Film Review: Evil Dead

Copyright: Sony Pictures
This picture shows everything that was, and still is great about splatter horror.

Since a certain imaginary hostel in Eastern Europe became a shrine where mainstream modern torture film was born, and Saw franchise began to regularly devise more and more sadistic dilemmas for its characters, humanity received a new phenomenon called torture porn. Yes, we collectively began to use the word "porn" to describe things.

Just as pornography denounces any resemblance to an actual sexual intercourse and chooses to stylize them to the point where they completely lose touch with reality, so have the directors of horror films began to express suffering.

However, while the scenes of real violence cause nausea and leave serious consequences to the viewers (this lesson of human behavior became clear in various army testing laboratories when the military unsuccessfully experimented with violence desensitization), cinematic torture is more acceptable to our eyes. We know it's not real, but it still manages to press the right mental buttons.

Evil Dead has a lot of violence. It’s neck deep in scenes of bloodletting and various dismemberment, but it’s not torture porn. Instead, its director opted for something much older - it is truly a purebred splatter horror, a genre that was drowned by the sheer weight of its newer and harsher cousin. In this semi-remake/semi-continuation of the famous work by Sam Raimi, a group of young people travel to an isolated cabin in the woods. Their goal is to take one of them off drugs by going cold turkey. Instead, they discover a weird chamber beneath the cabin and unintentionally summon a demonic evil. Very soon, their stay in the woods becomes a struggle for survival .

Splatter is a genre that glorifies bloody violence to a nearly comical level. All the right elements of that genre are in this movie: sawed-off shotguns, nail guns and of course, an indispensable tool from the Evil Dead series, the glorious chainsaw.


The film was directed by the newcomer Fede Alvarez. He achieved a spectacular pace in his first full-featured movie, accompanied by a young and fairly unknown cast. Raimi and the iconic Bruce Campbell acted as producers and together successfully overcome the generational gap as well as the unrealistic expectations of the now middle-aged fans of the original series.

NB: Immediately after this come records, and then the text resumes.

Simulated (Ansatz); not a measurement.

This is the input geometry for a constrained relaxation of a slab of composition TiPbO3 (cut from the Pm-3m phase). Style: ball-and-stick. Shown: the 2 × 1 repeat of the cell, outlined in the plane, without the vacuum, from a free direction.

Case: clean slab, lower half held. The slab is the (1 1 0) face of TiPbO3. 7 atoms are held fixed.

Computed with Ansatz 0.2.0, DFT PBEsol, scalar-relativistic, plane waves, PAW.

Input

Evil Dead didn’t conform to current trends. Instead it remained within the same framework that had been outlined decades ago (albeit with the absence of the comedic side). It’s a very modern film, devoted to scaring us, and not making us nauseous like I Spit on Your Grave 2 tried to do.

With sharpness that exceeds the standard teens-in-the-forest horror, Evil Dead is a great splatter revival.